Thursday, January 26, 2012

Sharecropper Living



From Mississippi History Now, "Cooperative Farming in Mississippi," by Fred C. Smith: By 1932 the Great Depression had the country in its relentless grip and most Americans believed that something was very wrong.

Children went hungry, adults died of malnutrition, and in the richest agricultural region in the world, the Mississippi River Delta, families survived on the “3-Ms” – meal, meat, and molasses. There were tons of food around, but it was not profitable to transport it, to sell it. American agriculture was booming, yet people were under-fed. Warehouses were full of clothing, yet people were dressed in rags because they could not afford to buy new clothing. The situation was as bleak in the industrial economy as it was in agriculture. Industrial production had fallen by fifty percent.


Sharecroppers suffer

In the 1932 U. S. presidential campaign, New York Governor Franklin D. Roosevelt promised voters he would see to it that Americans got a “New Deal.” Part of the New Deal was a program designed to increase the price of farm products. The Agricultural Adjustment Administration (AAA) program paid farmers to take some land and livestock out of production. While AAA programs helped to rescue large, medium, and even small land-owning farmers, the same program drove poor white and black sharecroppers, the least powerful Americans, to the brink of starvation.

Over eighty percent of the farms in the Lower Mississippi River Delta Region were worked by sharecroppers and over eighty percent of those sharecroppers were black. Sharecroppers did not have money, tools, livestock, or land. Sharecroppers agreed to work the landowner’s land for a share of the proceeds from the sale of the crop. They bought their meal, meat, and molasses on credit from the planter’s commissary or from the local “furnishing” store. Few sharecroppers in the delta region had received cash income from their share of the crop since 1920. Most of them ended the year “in the hole.”

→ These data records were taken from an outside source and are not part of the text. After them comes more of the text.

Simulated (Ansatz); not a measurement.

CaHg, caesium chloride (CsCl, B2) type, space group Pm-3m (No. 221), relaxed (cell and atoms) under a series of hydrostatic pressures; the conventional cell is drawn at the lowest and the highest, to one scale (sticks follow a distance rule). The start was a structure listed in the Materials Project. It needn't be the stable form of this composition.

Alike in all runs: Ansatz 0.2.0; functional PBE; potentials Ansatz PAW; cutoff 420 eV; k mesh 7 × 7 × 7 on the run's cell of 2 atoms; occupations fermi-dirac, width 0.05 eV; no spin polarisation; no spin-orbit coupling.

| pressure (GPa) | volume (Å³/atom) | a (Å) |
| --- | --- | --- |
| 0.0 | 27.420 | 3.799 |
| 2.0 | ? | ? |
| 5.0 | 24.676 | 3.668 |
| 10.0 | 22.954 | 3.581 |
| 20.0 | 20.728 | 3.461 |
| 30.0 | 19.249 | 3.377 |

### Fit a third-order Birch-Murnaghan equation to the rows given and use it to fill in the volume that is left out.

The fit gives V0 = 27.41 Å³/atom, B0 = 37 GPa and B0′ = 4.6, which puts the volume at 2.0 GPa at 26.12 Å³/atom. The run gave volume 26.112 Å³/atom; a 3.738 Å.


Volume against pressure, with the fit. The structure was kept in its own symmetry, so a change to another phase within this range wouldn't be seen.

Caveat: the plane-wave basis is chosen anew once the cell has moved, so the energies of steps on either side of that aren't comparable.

The life of a delta sharecropper was hard. In the 1930s, it got harder. Taking advantage of the government AAA payments, planters soon began evicting sharecroppers, especially their least favorite ones. The least favorite of all sharecroppers were the men and women who had joined the Southern Tenant Farmers Union (STFU). The STFU, which started in Arkansas and spread to other states, attempted to organize black and white tenant farmers into a union in order to get better working conditions and a fair deal in their dealings with the planters.

In late 1935, C. H. Dibble, a planter in Parkin, Arkansas, evicted almost 100 sharecropper families. In March 1936 some of those families made their way to a cooperative farm at Hillhouse, Mississippi, lured by the promise of social equality and economic stability. (source: Mississippi History Now)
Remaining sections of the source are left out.